By Jemal Oumar
The breakaway Touareg state of Azawad swore in an interim government Friday (June 15th) in Gao, despite a lack of recognition from the international community.
The National Movement for the Liberation of Azawad (MNLA) established the interim authority unilaterally after a breakdown in talks with Islamist rebels Ansar al-Din. The secular-leaning MNLA originally declared an independent state in northern Mali on April 6th.
The inauguration ceremony, which featured a military parade, was attended by political elites, and important Azawadi and Amazigh religious and tribal figures who came from both inside and outside the region, as well as some diplomats and journalists, Azawad news agency reported.
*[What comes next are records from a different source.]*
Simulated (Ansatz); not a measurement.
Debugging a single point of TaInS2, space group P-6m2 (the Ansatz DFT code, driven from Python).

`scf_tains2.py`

Meanwhile, Ansar al-Din leader Iyad Ag Ghaly reportedly said his group did not back the new Azawad interim council.
“We reject the council’s declaration and we also reject the division of Mali because we’re Malian. Our goal is to apply the Islamic Sharia all over Mali, in both the north and south,” maliweb.net quoted Ag Ghaly as saying Friday in Kidal.
For his part, Belal Ag Charif, who was elected head of interim council, said that his government extended a hand of co-operation to all local and international parties “based on a non-negotiable Azawad principle, which is represented in the Azawadi people’s right to self-determination and to running their own affairs themselves”.
The interim leader laid out priorities going forward, including establishing security, forging an Azawad army, and creating a charter “that would establish the main principles of an Azawad constitution, which would consider the Qur’an and Sunnah as the source of legislation and stress respect for cultural diversity, opinion and political orientations of Azawad citizens”.
Ag Charif also called for “serious negotiations with Mali’s legitimate representatives on outstanding issues between the two states”.
As to dealing with the terrorist groups in the region, Ag Charif called on all armed Azawad groups to take part in the comprehensive national project which doesn’t exclude anyone and doesn’t accept anyone from outside. However, he rejected any military intervention in the region, saying calls for it were irresponsible.
However, some residents of Azawad viewed the interim government with scepticism, particularly with the presence armed groups such as Ansar al-Din, al-Qaeda in Islamic Maghreb (AQIM) and the Movement for Unity and Jihad in West Africa (MUJAO) that do not recognise the council.
“I think that there are challenges facing this council because it doesn’t have the representation of all political and armed factions in Azawad, and even the civil society is absent from its formation,” al-Mouloud Ould Ramadan, an Azawad Arabs spokesperson, told Magharebia. “As Arabs, we weren’t invited to participate, Ansar al-Din refused to take part, AQIM has a presence in Timbuktu and its suburbs, and the MNLA can’t militarily confront it.”
“The new government should have invited all citizens of this region to a comprehensive conference to discuss issues of concern to all of us,” he concluded. “In this way, we would come out with a clear view and form a vision about peacefully or militarily expelling al-Qaeda.”
But Mubarak Ag Mohamed from the MNLA media office told Magharebia that authorities were optimistic that all armed Azawad groups would join them, adding they would “wisely deal with non-Azawadis until they get out of our land”.
Meanwhile, as part of efforts to keep up with the work of new council, Gao young people formed what they called the “Co-ordination of Azawad Young Volunteers” (CJVA) led by al-Mubarak Ag al-Bashir with the aim of rescuing youths from Ansar al-Din, AQIM and MUJAO and monitoring the work of interim council.
“This co-ordination includes youths from all ethnicities in Azawad,” Mohamed Ag Ahmedu, a journalist and a member of the new group, told Magharebia. Ag Ahmedu explained that it was his group that mobilised people to take to the streets in demonstrations against extremists.
“In our work, we depend on persuasion and guidance to make young people renounce jihadist ideology because the extremist groups wash the brains of those young people,” he said.